[Schema] should taxonomy be optional in vulnerability?

GFDRR / rdl-standard

The Risk Data Library Standard (RDLS) is an open data standard to make it easier to work with disaster and climate risk data. It provides a common description of the data used and produced in risk assessments, including hazard, exposure, vulnerability, and modelled loss, or impact, data.

https://docs.riskdatalibrary.org/

Creative Commons Attribution Share Alike 4.0 International

16 stars 1 forks source link

[Schema] should taxonomy be optional in vulnerability? #202

Closed odscjen closed 1 year ago

odscjen commented 1 year ago

From example being developed in https://github.com/GFDRR/rdl-standard/issues/135#issuecomment-1686621456 the dataset doesn't have a specific taxonomy scheme that it's used. Should we make this field optional instead of required?

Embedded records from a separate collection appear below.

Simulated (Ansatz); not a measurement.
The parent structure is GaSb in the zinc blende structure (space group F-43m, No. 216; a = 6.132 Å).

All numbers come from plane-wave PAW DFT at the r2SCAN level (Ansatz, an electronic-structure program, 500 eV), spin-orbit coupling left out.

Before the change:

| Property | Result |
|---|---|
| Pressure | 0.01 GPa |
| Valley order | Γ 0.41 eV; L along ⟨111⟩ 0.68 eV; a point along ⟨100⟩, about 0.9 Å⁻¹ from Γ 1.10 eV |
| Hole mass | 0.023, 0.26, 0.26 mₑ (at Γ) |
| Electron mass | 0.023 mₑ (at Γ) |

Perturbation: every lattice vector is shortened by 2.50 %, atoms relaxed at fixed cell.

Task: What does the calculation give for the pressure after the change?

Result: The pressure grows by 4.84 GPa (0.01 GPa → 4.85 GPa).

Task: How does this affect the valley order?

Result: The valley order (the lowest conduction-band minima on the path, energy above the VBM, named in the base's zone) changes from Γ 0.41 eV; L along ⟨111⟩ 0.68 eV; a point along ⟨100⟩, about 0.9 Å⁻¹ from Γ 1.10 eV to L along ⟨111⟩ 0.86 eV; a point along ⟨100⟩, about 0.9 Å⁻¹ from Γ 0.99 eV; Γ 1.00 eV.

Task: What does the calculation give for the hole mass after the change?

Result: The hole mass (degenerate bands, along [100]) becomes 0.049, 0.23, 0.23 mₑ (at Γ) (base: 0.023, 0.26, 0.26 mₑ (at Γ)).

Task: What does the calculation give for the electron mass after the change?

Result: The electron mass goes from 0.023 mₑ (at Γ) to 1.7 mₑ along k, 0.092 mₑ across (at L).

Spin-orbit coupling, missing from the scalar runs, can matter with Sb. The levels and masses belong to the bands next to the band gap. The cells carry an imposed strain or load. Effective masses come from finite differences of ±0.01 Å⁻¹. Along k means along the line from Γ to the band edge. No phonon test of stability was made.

If it does need to stay as required we should add a code to 'classification_schema.csv' to cover these scenario's for consistency and add a bit to the guidance to state what to use in this situation.

Code	Title	Definition	Source	Category
internal	Internal	The categories defined within the dataset methodology. These have not been explicitly taken from a declared taxonomy scheme.

stufraser1 commented 1 year ago

Good point - some vulnerability relationships relate to only a general occupancy type e.g. 'residential', 'commercial', 'industrial'.

Either we (1) assign taxonomy type based on this - we can create one in ODS/GEM taxonomies for general residential with all other taxonomy string components as unknown, or (2) make taxonomy optional and fall back on the occupancy type only - which now I look for it, isn't within the schema or codelists (was this removed, we had it in at one point).

We need some way to tie the V relationships to a type of exposure - and using exposure_ctegory to tie it to 'buildings' is not enough.

odscjen commented 1 year ago

We did remove occupancy type as this isn't necessarily always the same across every asset in a dataset.

vulnerability.taxonomy as it stands doesn't hold the actual taxonomy codes (for the same reason of them not being the same across every asset in a dataset), it gives the name of the scheme that the taxonomy codes in the dataset are taken from, e.g. GED4ALL.

matamadio commented 1 year ago

Taxonomy should be optional, because exposure grouping is often custom.

some vulnerability relationships relate to only a general occupancy type e.g. 'residential', 'commercial', 'industrial'.

That is true, yet datasets could include one or more of these occupancy types. Right now we identify only category (buildings, infrastructure, agriculture, population, natural environment). Occupancy type would refer only to buildings. I would keep occupancy details as part of data instead of metadata - at least for this release.

stufraser1 commented 1 year ago

Not having this in the metadata reduces search capability - it is useful for users searching V functions to filter by those suitable for Residential buildings, or by a certain construction type, for example (see OpenQuake tool example), but yes by including in metadata we potentially introduce long string / array of occupancy types

odscjen commented 1 year ago

For this iteration of the standard I think we should make it optional. The next version of the standard could look to work out if occupancy is worth putting back in, and in conjunction making taxonomy (the name of the taxonomy scheme) required. @matamadio @stufraser1 is this okay?

odscjen commented 1 year ago

@stufraser1 are you okay with the above suggestion?